Swaptions Gamma Interview Questions

Question

A while ago, I interviewed for a trader role and was given the below assignment (I didn't get the job). I wanted to revisit the questions to learn from my mistakes and be better prepared next time. Generally speaking, I have a good understanding of options and greeks but for some reason I'm having a hard time applying it here.

Question 1 Based on the P&L profile below please calculate a 25bps gamma profile for the up and down shocks.

I'm not sure what's meant by gamma profile or why the +/-50bp values are highlighted. I see that the changes in P&L are non-linear and asymmetrical, similar to the payoff diagram of a long put.

I know that

$\\P\&L$ = $\delta$ * $\Delta$S + $\frac{1}{2}$ * $\Gamma$ * ($\Delta S^2$)

but I'm not sure how to isolate the delta and gamma. Any pointers would be appreciated!

Question 2 The desk would like to purchase 5k of 25bps gamma with a goal of remaining delta and vega neutral. Utilizing the trades below develop the most cost efficient (cheapest 1m carry) way to achieve this goal.

To calculate 25bps Gamma, I used the following formula:

$\Gamma_{25}$ = $\frac{Dn_{25} + Up_{25} - 2 * Base}{2 * Base * 0.0025^2}$

which gives me the following values:

1m/10y = 102,204
3m/10y = 32,932
6m/10y = 16,095
1y/10y = 7,515
2y/10y = 3,671

I thought I should be able to re-calculate the Delta (10bp) as $\\Up_{10} - Base$ but the results don't make sense.

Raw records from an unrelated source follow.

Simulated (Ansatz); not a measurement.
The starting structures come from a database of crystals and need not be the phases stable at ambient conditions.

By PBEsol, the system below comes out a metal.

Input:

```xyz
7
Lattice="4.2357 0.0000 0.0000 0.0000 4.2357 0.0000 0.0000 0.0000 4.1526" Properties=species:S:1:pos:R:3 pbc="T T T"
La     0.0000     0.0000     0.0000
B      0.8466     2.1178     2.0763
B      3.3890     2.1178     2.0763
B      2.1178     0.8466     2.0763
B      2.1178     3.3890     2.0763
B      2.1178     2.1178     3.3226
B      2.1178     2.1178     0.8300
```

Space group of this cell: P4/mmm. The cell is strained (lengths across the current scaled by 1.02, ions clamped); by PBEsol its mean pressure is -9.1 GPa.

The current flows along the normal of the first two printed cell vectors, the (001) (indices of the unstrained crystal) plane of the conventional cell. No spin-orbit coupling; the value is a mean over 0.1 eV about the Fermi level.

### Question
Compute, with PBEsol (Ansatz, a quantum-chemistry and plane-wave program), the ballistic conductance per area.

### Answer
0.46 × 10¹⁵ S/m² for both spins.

Can you confirm that my delta/gamma calculations are correct or tell me where I went wrong?

Finally, I tried to find a combination of straddles where the Gamma ~= 5k and Delta and Vega are close to 0 but I'm having a hard time finding a feasible solution, which makes me think my Gamma calculations might be incorrect.

Answer 1

Using Taylor polynomials of 2nd order:$$V(r+h)\approx V(r) + \frac{\partial{V}}{\partial{r}}h +\frac{1}{2}\frac{\partial^2{V}}{\partial{r}^2}h^2$$ $$V(r-h)\approx V(r) - \frac{\partial{V}}{\partial{r}}h +\frac{1}{2}\frac{\partial^2{V}}{\partial{r}^2}h^2$$

The sum of the previous 2 equation will give us gamma as: $$Gamma = \frac{\partial^2{V}}{\partial{r}^2} \approx \frac{V(r+h) -2V(r) + V(r-h)}{h^2}$$ whereas the difference of the two equations will give us delta as: $$Delta = \frac{\partial{V}}{\partial{r}} \approx \frac{V(r+h) -V(r-h)}{2h}$$

if you substitute Up10 for $V(r+h)$, Dn10 for $V(r-h)$ and 0.001 for $h$ in the Delta equation and multiply by 0.0001 (to get the 1 bp Delta) you will re-calculate the Delta (as presented in your table).

You can calculate Gamma in the same fashion (Up25 for $V(r+h)$, Dn25 for $V(r-h)$ and 0.0025 in gamma equation and multiply by 0.0001)